If I understand you correctly, then I think we agree.
Like the cogito ergo sum argument, ascribing axioms to the nature they describe conflates the subjective with the objective. For example, if I write a computer program that runs a simulation which calls for an abstract object or property - for example: one electron, or one topology, or one polygon of a given dimension within the defined scale of the program - every time it renders a thing or moves a thing, and that abstraction exists as a single entry in a single instance of a library in memory, then it’s more accurate to say that part of that thing is the same part as all other instances of the same part in all other things. Now, I’m not saying this is necessarily true. It could quite well not be. But the mere fact that it can’t be disproved casts doubt on the uniqueness of things. It could well be that the very axioms of mathematics which we’ve happened as a species to analyze the universe with are in no way special to the universe, and that there are other axiomatic systems which yield equally valid descriptions.
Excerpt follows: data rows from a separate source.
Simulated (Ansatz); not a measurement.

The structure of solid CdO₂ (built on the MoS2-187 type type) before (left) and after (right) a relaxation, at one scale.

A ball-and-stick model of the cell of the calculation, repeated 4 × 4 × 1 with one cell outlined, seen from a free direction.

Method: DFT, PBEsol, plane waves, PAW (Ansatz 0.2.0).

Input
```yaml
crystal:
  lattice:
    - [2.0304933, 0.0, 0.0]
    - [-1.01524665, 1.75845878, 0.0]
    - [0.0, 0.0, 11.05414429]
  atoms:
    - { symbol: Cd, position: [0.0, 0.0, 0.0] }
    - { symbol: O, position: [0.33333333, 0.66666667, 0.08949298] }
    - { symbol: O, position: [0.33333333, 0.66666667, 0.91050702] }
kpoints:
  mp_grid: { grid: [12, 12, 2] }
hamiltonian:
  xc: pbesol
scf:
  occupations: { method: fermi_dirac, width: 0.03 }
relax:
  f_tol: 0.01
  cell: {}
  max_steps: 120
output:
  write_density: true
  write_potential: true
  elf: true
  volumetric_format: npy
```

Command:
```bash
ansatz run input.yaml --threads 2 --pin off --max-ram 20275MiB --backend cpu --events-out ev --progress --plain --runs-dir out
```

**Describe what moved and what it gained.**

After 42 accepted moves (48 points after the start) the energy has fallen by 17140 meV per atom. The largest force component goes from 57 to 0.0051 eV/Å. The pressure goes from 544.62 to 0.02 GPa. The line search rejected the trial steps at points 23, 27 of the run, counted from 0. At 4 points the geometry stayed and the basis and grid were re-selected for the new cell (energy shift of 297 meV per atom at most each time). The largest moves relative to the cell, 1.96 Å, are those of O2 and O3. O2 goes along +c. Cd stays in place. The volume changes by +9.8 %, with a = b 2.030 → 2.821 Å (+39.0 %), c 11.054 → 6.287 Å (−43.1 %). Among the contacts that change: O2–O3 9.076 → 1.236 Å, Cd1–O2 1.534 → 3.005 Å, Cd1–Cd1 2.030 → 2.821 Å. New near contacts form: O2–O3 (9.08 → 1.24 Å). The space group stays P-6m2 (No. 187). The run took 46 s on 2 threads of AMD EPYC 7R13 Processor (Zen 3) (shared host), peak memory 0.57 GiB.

The question I would then have is whether there is a more fundamental logic that can show different mathematical systems to be logically related. If not, we’d have to face the possibility that different axiomatic mathematical systems describing what we think of as the same natural universe might be fundamentally incompatible, which then casts doubt on our concept of a unified reality. This is in fact what I was getting at months ago in the Simulation Argument thread, that our very understanding of what a simulation is and isn’t might be hopelessly naive…that, on one hand the things we call simulations which we make simple versions of in computers and on paper, and on the other hand the thing we call base reality or physical reality or even just not an artifact, might only be two simple categories in a much larger phase space of heretofore imagined alternatives.
We might eventually have to face the possibility that being finite and limited to subjective knowledge, we can never truly know the whole elephant. But in realizing that the part we’re grasping isn’t the whole elephant, we might at least expand our tool-set(s) for understanding more of the elephant.